With respect to identity of language with thought and possible independence of logic, consider how many Asian languages, written and learnt in Kanji or katahana, uses a different part of the physical brain when bring processed.
Yes, consider, eh? If this is true, it would indicate one obvious finding: that activity of the brain is specific to the form of a language. But then what would this indicate? Looks to me it likely tells us that while language is such a strongly regarded function and process of the mind, it is something that the mind treats as other than the substance of the mind and other than a controlling factor of the mind. If language were of the substance of the mind, wouldn't one fully formed language have a "manifold" sameness of brain operations with another language? (If I understand "manifold" relationships from a glance at tortoise's post and A-G's linked article.) And if language were a controlling factor of the mind, wouldn't the meaning and flow of words have this same "manifold sameness?" (Can I use that phrase, tort. and A-G?)
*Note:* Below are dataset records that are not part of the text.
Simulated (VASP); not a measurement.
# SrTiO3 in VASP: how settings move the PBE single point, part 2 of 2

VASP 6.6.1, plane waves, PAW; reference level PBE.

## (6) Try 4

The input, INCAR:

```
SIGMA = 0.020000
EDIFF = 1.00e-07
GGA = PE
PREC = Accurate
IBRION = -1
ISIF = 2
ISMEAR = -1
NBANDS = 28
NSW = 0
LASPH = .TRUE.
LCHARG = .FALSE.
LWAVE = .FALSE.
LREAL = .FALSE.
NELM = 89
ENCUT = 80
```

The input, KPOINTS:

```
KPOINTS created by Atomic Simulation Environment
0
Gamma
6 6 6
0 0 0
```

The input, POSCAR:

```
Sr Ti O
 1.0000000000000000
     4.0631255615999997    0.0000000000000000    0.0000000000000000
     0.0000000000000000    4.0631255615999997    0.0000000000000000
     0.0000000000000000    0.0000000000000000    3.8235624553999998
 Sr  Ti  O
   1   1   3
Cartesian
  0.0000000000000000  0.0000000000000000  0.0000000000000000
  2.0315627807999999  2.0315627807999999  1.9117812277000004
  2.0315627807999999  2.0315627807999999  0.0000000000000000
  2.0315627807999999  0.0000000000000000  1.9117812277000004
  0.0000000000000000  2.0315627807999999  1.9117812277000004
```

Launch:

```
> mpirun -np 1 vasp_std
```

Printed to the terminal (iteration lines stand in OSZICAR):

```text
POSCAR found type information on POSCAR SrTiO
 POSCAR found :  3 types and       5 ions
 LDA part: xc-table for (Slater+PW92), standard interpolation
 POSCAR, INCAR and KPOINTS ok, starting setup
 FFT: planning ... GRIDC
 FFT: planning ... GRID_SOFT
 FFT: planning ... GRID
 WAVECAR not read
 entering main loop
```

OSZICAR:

But maybe not, due to differences in things such as syntax, that cause thinking through language to be different from one language to another, so the questions include "How different are the brain patterns, using one language or another? -- How well is this measured and in what context? -- What kinds of persons provide the samples (people who speak only that language, or who speak multiple languages)? and so on.
Non-academic as I am, this is interesting stuff. Do you have further information? Links?
Still, I find Dr. Willard's semantical study to be persuasive enough: Language is not a thing which contains thoughts. But some folks "require a sign," in science or parascience, if that's a word.
For many years there had been some suggestion that if people of different cultures using different languages actually were discernibly different with respect to God given rights and how theythink, then such a difference would be most manifest between Chinese/Japanese and Western cultures. Yet it's rather amazing that the same rules of inference and deductive logic are intuitively understood by both cultures.
Right, and so processes of mind are very similar and seem to be definitively so, no matter the language, eh?
More discernible epistemilogically, would be a difference in religious structures....
Excellent observation, since this is the stuff of bases, or foundations (whether one is religiously theistic, or religiously agnostic, or religiously atheistic)
I would disagree, and I acknowledge that not everyone is on the same page in this regard. On one hand, you have many theologians who have argued that the reason people should believe in Christianity is that it is eminently rational. On the other hand, you have many people (and other theologians as well, though they typically seem to fall into the first camp) who believe that rationality has nothing to do with it.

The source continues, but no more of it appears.